Other things being equal, I would prefer to provide a thrift interface to add/rename/remove keyspace and CFs through a single coordinator node (vs having to update each node via JMX, or push out a new config file). Keeping things config-file based has two drawbacks:
- it requires filesystem access for whoever is doing the update, which is problematic in some environments
- it makes life difficult for systems building on top of cassandra that want to automate this (easy for a human to dsh scp from somewhere; possible, but painful, to integrate this into an automated system that is more than a one-off)
- it requires either all nodes being up for the upgrade, which is simple but unrealistic, or ops manually re-pushing the update to nodes that are down, which is a pita
So if we can instead move to a system where KS/CF definitions are stored in a system CF and updated programatically, I think that would be best.

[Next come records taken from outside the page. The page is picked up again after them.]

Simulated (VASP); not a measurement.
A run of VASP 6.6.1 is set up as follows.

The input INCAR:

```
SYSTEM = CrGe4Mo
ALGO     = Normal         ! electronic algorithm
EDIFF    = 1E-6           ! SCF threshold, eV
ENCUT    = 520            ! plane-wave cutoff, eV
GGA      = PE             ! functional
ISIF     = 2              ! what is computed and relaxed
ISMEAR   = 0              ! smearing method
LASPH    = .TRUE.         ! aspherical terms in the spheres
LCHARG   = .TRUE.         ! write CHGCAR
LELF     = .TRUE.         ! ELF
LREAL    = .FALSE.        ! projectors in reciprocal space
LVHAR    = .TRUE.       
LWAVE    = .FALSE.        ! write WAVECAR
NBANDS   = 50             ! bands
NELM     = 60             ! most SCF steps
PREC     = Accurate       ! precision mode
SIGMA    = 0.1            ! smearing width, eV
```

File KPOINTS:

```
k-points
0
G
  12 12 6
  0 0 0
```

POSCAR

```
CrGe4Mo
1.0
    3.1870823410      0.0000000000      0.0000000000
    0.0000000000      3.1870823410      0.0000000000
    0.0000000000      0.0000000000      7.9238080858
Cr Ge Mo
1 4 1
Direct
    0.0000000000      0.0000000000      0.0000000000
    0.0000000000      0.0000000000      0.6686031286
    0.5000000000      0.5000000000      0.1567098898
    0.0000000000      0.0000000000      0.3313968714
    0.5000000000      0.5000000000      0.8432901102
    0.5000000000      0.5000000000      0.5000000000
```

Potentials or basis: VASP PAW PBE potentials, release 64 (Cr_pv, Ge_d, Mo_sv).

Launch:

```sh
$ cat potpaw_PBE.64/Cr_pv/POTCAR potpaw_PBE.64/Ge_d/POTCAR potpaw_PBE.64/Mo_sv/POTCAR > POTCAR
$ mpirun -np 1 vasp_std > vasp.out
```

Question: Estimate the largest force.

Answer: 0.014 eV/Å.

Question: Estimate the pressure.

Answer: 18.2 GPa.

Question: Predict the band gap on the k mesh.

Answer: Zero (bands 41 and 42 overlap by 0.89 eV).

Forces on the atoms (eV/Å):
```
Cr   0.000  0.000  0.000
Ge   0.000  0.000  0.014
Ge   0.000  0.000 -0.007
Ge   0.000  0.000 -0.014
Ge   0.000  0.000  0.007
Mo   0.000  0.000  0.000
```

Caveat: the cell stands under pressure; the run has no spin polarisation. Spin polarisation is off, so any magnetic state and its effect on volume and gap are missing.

Possible evolution of the code might look like
(1) move KS/CF definitions into the system table
(2) add schema change methods internally and tests (possibly expose via JMX for manual testing, but not nodeprobe)
(3) add thrift interface to send schema changes out to other nodes
(4) add gossip of MetadataVersion (a user provided? automatically generated? identifier string): gossip automatically handles updating nodes that were down on what happened while they were out. Full schema will not fit in gossip but a version id will. A node whose internal MV is lower than one it sees in gossip, should ask the node w/ the higher version to send it the new version. (Remember we cannot rely on HH for this since the FD may not have recognized that the node was down when the update was happening).
We punt completely on two clients requesting conflicting changes from different coordinator nodes. "Don't do that." (Just as copying out two conflicting config files is Bad.)
One possible layout for the metadata CFs:
migrations: hardcoded key of "migrations": each column w/ name of MetadataVersion contains the op performed
schema: key of MV, supercolumns of KS, columns of serialized CF definitions
so on startup, we read latest MV from migrations row, then the associated schema.
(Looked at this way it seems like we should just have MV be a TimeUUID and not make client deal w/ that.)